Manage Authentication on Confluent Cloud¶
Confluent Cloud provides comprehensive authentication mechanisms to secure access to its resources. This guide covers the different types of authentication available and how to use them effectively.
Introduction¶
Authentication in Confluent Cloud is designed to support both human users and automated systems:
- Human users authenticate through user accounts, which can be managed directly or integrated with SSO providers.
- Applications and services authenticate through workload identities, which include service accounts, OAuth identity pools, and certificate identity pools.
Each authentication method has specific use cases and security considerations. Choose the method that best fits your needs:
- Use user accounts for human access and development/testing.
- Use service accounts with API keys for external applications.
- Use service account without API keys for Flink statements and connectors to access Kafka topics.
- Use OAuth/OIDC for enterprise workload identity integration.
- Use mTLS for certificate-based authentication.
User accounts¶
User accounts in Confluent Cloud are designed for individual users who need to access the platform. These accounts:
- Can be managed through the Confluent Cloud Console.
- Can be integrated with Single Sign-On (SSO) providers and mapped to enterprise user groups using group mappings.
- Are ideal for development, testing, and administrative tasks.
See User account types for detailed information about managing user accounts.
Workload identities¶
Workload identities are designed for applications and services that need programmatic access to Confluent Cloud resources. They include:
- Service accounts: An account defined in your Confluent Cloud organization for applications or services that need to access resources programmatically.

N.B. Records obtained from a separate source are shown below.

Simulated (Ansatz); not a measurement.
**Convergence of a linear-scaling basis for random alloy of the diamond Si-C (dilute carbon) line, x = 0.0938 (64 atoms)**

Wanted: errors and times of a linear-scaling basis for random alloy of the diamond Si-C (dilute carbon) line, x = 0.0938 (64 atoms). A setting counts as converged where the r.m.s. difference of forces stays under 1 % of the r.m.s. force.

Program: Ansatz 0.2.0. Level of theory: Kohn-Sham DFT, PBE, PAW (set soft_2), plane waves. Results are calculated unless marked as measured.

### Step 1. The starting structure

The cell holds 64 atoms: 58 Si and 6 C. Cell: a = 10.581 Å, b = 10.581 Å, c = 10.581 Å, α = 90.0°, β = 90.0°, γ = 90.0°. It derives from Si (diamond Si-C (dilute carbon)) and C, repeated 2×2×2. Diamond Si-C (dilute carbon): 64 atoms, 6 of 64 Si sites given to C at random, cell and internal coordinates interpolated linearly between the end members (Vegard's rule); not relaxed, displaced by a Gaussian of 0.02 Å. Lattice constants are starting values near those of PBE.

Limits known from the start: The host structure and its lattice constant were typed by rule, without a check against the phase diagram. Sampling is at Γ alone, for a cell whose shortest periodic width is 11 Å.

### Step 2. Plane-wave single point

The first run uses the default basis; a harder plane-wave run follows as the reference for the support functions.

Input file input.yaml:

- Identity pools: Support OAuth and mTLS authentication for groups of applications.
Key features:
- Organization-level resources that span your entire Confluent Cloud organization
- Support fine-grained access control through RBAC roles and ACLs
- Enable secure integration with external systems and services
- Can be managed through the Confluent Cloud Console, Confluent CLI, or Confluent Cloud APIs
For more information, see Workload Identities and Identity Providers on Confluent Cloud.
Workload identity providers¶
Workload identity providers enable secure integration with external identity management systems. They support:
- OAuth/OIDC: For integration with enterprise identity providers.
- mTLS: For certificate-based authentication.
- Certificate revocation: For managing access control.
- JWKS URI management: For secure key distribution.
Key features:
- Support for enterprise-grade security requirements
- Integration with existing identity management systems
- Fine-grained access control through identity pools
- Certificate-based security for high-security environments
For detailed information about configuring and managing identity providers, see Workload identity providers.
Best practices¶
When implementing authentication in Confluent Cloud, follow these best practices:
- Use service accounts with API keys or identity pools for external applications.
- Use service account without API keys for Flink statements and connectors to access Kafka topics.
- Regularly rotate API keys and review access permissions.
- Implement proper secret management for API keys.
- Monitor authentication and authorization events.
- Clean up unused accounts and API keys.
- Use appropriate scoping for API keys to limit access.
For detailed best practices, see Best Practices for Using API Keys on Confluent Cloud.